I don’t personally know any archaeologists. But if I could single out one who is an unapologetic apologist for archaeology, it would be Sarah Parcak. Her book, Archaeology From Space, won the most recent Phi Beta Kappa Book Award for Science. I heard about it when I tuned in to the online awards ceremony. Parcak’s brief remarks about her book were all that was needed for me to add it to my must-read list. I was not disappointed.
I’d heard of using LIDAR mapping to discover archaeological sites through perusing the occasional news article. What I didn’t know was that prior to LIDAR, older eye-in-the-sky technologies were already aiding archaeologists. I also didn’t know that you and I can aid archaeology from the comfort of our homes and an internet connection through Global Xplorer, launched by Parcak and her team after she received the 2016 TED million-dollar prize for her dream-big audacity. I’m looking forward to seeing Peru from Space!

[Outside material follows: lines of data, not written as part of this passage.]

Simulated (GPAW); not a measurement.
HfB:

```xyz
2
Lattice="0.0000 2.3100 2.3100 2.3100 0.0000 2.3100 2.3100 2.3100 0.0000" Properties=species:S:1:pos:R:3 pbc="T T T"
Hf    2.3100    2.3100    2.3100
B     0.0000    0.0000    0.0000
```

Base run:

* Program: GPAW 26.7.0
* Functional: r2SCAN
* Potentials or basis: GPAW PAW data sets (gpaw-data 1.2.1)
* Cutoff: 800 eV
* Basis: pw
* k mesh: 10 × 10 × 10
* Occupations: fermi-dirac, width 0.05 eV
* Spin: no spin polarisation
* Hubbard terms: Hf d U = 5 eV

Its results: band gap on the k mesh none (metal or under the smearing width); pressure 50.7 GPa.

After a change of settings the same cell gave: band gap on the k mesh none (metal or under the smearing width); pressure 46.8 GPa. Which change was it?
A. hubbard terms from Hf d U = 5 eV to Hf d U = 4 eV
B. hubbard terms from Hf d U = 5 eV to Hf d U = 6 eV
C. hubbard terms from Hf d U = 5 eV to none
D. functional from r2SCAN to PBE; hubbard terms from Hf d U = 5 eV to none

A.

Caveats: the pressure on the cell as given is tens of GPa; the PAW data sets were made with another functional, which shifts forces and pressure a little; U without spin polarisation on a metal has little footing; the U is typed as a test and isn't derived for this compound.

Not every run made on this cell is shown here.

Satellite imagery gives you a starting point, a narrowing down of possibilities. Then comes the hard work of dig-in-the-dirt archaeology. Parcak goes into fascinating detail focusing on some well-chosen examples in her career; successes and failures both get the royal treatment. Her story-telling is brisk and bursting with enthusiasm; reading it I felt like I was right there in the thick of things. And she’s funny. Humorous asides punctuate the text all over. I believe her when she thanks her editor in her acknowledgement for the “tough love and for reading early drafts containing terrible jokes that needed to be buried in tombs forever. May they never resurface.” Well, the jokes that she did leave in bring joy to this reader!
While Parcak is an Egyptologist by specialty, and she goes into fascinating detail in this area, her many collaborations lead to projects in North America, Europe, and South America. I enjoyed reading about different archaeological sites, different concerns, different challenges, and how much we can learn about the past. The chapter on looting and the trade in antiquities is heartbreaking. Many people involved are caught in a system fueled on the one hand by greed, and on the other hand by poverty. Not knowing much about this area, I found it particularly eye-opening.
My favorite chapter in her book is “The Future of the Past”. (This reminds me I should re-read Alexander Stille’s excellent book of the same name. I see it on my bookshelf beckoning!) Parcak begins by imagining a future archaeotechnician in the year 2119 acquiring data with the help of several scanning bots. She then ties the different activities to what’s possible now, what’s in the near-future, and what’s not so easy to achieve. She also makes what I think is a prescient prediction: “In the future, I think it’s very likely that all archaeologists will develop an additional primary expertise within the sciences… [those] with strong scientific and interdisciplinary backgrounds have a far greater chance of employment… we have to ask ourselves whether archaeology will become a sub-focus within the sciences.”
What got me really excited was reading about hyperspectral imaging in archaeology. As a chemist attempting to get students interested in making visible the invisible (via the interaction of “light and matter”), I’m starting to re-imagine different aspects of my G-Chem 1 class to make it archaeologically-themed. We already talk about different types of spectroscopy to identify the structures of atoms, molecules, and crystalline solids, but I hadn’t connected this to a larger systemic context; maybe archaeology could be the link! I could even tie it to space exploration, as Parcak does with both wit and aplomb. Why is it that I’m always excited about revamping a class shortly after I’ve finished teaching it? I’ll need to wait until next fall. Right now I need to focus on G-Chem 2 as the spring semester is about to begin.
While I find archaeology fascinating, I’ve never pictured myself as an archaeologist because I don’t think I could survive the hard, painstaking, outdoor work in terrible weather. I much prefer reading from my armchair. A number of years back, I did incorporate a book by archaeologists into a first-year living-learning-community that my G-Chem class was a part of. Perhaps I could do something similar with Parcak’s book, but I’ll have to think more about how exactly this might work. Oh, so many ideas, so little time! At least Parcak’s book motivated me to play Thebes this weekend. That’s the closest I get to being an archaeologist. Until I get going on Global Xplorer. I’m holding off for at least a month because early in the semester is not a good time to potentially get addicted, and not put in the time doing my actual job as a chemistry professor.